When considering an order of spare parts, don’t strictly review the list from the dollar value of the order. Consider the ramifications if the item fails and you need a replacement during commissioning or startup. Err on the side of slightly over-ordering commissioning spares and components for the sake of schedule certainty. Perhaps not every gasket or bolt needs commissioning spare. But consider the costs of manpower waiting for days on a small, $100 component and you will see that having extra is cheap insurance.
A typical complaint from client teams is that the equipment provider simply puts together a list of every component in the equipment order and recommends you buy two of them. A better approach is to look at the overall frequency of a component in the system, the cost and lead time of that item if it failed during commissioning, and based on past commissioning experiences, how often the components fail during first use…particularly if it’s common for them not to be maintained properly between delivery and commissioning and startup. Providing a refined list will benefit both the equipment provider and client team by ensuring they’ll have most if not all of the materials on site when needed.
Delivery of Spare Parts
Delivering spare parts is often an overlooked area of field service support for large projects. The dollar value of these items is usually not high enough to garner much attention within organizations; however, providing critical spares in a timely manner allows for smooth supply chain activity.

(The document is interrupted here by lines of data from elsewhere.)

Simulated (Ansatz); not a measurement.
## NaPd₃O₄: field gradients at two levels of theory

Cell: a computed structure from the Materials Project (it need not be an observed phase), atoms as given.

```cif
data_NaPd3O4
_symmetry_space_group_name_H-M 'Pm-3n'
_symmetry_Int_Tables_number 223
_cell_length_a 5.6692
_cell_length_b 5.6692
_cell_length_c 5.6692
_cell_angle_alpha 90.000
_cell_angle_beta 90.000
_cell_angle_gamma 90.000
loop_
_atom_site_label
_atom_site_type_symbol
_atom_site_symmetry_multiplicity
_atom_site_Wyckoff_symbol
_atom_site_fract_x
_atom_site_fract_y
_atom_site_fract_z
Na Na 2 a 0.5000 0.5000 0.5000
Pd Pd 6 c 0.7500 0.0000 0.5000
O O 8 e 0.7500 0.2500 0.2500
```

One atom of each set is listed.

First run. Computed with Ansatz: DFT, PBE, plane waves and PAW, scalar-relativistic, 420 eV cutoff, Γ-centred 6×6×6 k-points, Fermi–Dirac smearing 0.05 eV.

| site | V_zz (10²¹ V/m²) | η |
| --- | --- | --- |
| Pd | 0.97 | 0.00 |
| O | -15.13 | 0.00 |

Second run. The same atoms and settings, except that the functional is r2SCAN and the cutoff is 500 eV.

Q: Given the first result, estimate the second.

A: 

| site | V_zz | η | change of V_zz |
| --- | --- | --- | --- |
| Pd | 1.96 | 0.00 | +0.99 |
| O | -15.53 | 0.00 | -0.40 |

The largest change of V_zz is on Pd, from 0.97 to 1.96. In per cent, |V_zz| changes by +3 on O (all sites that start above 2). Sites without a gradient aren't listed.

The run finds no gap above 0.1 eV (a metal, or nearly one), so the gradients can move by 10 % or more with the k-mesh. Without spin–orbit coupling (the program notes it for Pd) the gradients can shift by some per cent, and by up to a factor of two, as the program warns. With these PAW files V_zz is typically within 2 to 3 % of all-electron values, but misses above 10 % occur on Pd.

Regarding two-year spares or simply long-term spares for operations, these items are typically procured under a separate purchase order via the operations organization, not the project team. However, to be cost-effective, review the equipment providers recommended commissioning spares and 2-yr spares lists in parallel and together with your operating organization. There are often a lot of commonalities between the lists recommended by equipment providers. This overlap will often allow the project team to be slightly more aggressive in ordering commissioning spares, knowing that unused items can be transferred to operations for long-term 2-yr spares requirements, and operations can potentially reduce the dollar amount of their 2-yr spares orders once taking credit for unused commissioning spares. This results in a win for both parts of the client organization.
Installation of Spare Parts
Once the spare parts have arrived at the job site, clients will often request assistance with ensuring the equipment is installed correctly. A client’s field program can often have large disconnects in activities for which they could benefit from equipment provider support. Installation may take place immediately upon receipt or equipment could be part of an overall erection sequence, and not be set in place for some weeks after delivery to the site. Mechanical installation may occur, but the installation of specialized valves and electrical integration with the facility may occur weeks or months later. Overall mechanical completion could be finished, but energization, pre-commissioning, or startup could occur weeks or months later. The point to remember is that the larger, more complex equipment will likely require field service support to be broken up into multiple, discrete activities. As such, commissioning support for large, complex equipment can become a project onto itself.
After Spare Parts – Getting Training Going
Once all commissioning spares have been received, it’s time to start up the machine! Congrats! Wait….Is proper training required? It probably is. So take a breather and consider what is needed to keep the machines running in tip-top condition.
Equipment providers should have already delivered a training plan prior to the commission spares. Key members of the field construction staff and operations staff should be included in discussions as needed. The more opportunities for the final user to get familiar with the equipment the better. Assigning operations representatives to work with commissioning team representatives and onsite equipment provider support personnel results in a smoother startup and handover to operations.
Additionally, consider holding informal half-day or full-day training sessions with the onsite operations team and equipment provider’s personnel at the end of commissioning. Oftentimes, a few hours of practical, hands-on instruction, provided by a supplier’s site representative will be more effective at providing the client’s operations team the confidence to operate the new equipment than weeks of classroom training. As the operations group often have separate maintenance departments, this also includes having separate equipment order walk-throughs with the maintenance personnel to demonstrate typical preventative maintenance routines.
Don’t Forget the Two Year Spare Parts
Hopefully, the two-year spare parts were ordered with the commissioning spares. But if not, don’t delay. As engineers move on to other projects, too often previous projects get overlooked. Ensuring the equipment runs well into the future requires a proactive spare parts plan.
If all the spare parts for the project have arrived, ensure they are stored as per the manufacturer’s recommendation.